ON HOW I BECAME A VOLUNTEER

“I first came to the Azov battalion base on June 12, and we stormed Mariupol on the first night. Before that, the battalion commander asked who was willing to participate in the operation and who was to stay. I understood that I could not go as a journalist. So, I said I was not taking my camera and was going as a fighter. Instead, I took just one camera instead of two or three, and it was enough.

“I was expecting to spend two or three weeks with the battalion and that’s it. In a few weeks I asked for a leave to go back to Kyiv, wrote an article, and came back to Azov. When it became calmer in Mariupol, we, battalion fighters, trained for two months with foreign experts, it was serious. We did not spare either bullets or other supplies, or money.

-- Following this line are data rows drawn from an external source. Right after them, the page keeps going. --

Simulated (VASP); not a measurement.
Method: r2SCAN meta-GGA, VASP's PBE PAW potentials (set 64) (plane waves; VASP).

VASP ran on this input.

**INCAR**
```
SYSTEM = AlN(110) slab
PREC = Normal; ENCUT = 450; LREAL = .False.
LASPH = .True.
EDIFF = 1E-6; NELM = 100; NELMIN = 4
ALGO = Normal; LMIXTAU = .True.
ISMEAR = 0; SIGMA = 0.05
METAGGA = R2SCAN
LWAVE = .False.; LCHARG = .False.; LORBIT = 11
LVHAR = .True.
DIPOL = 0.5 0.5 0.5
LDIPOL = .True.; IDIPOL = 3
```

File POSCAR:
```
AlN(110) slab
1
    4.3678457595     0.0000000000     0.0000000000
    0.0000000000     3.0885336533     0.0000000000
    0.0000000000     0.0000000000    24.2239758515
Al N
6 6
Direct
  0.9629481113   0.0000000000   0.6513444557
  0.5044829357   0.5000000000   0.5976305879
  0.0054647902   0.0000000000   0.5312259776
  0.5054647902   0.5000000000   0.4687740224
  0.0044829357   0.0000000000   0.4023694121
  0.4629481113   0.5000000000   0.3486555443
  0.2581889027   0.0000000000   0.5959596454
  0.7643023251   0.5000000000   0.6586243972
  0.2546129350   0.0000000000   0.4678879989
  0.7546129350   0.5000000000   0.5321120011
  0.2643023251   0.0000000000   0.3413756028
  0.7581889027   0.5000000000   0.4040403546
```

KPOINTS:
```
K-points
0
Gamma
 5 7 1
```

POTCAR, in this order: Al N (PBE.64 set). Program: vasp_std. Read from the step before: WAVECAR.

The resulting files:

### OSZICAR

“I already had some experience of the sort. I used to collect military equipment models, participated in expeditions of ‘black archeologists’ near Kyiv, read a lot of books on military history. However, I did not expect all this would come that handy. The tactics of a battalion or company, the rules of using artillery do not change in general.”

ON ACTION AT WAR

“The first impression from combat activities was that everything is happening much slower than in a movie. There is no action. A tank may approach, people might look at it, figure out which weapon to use to fire at it, two hours might pass, and the tank might be still standing somewhere. In reality, war is a hundred times slower than it seems. Only street fights can be fast. But even there, you can run 200 meters and then wait for half an hour.

“You barely ever need a gun, because close fights are extremely rare now. Artillery shells are fired in different directions, and there is no point in carrying around a lot of equipment. You need to equip yourself more or less light, so you could make it to shelter. But I always have a lot of equipment: a fifth class bulletproof vest, a sniper rifle, a hand grenade launcher, I like carrying my stuff with me.”

ON PHOTOGRAPHY STANDARDS

“I first picked up a camera in 2008, before that I didn’t even use the cheap ones. At first I photographed in a studio, and then I started making street photos. I have always found it interesting to watch people, actually that is why I worked in marketing, studied the market and peculiarities of the consumers’ choice. I also know quite a lot about fine arts. These two factors determined what I was going to capture.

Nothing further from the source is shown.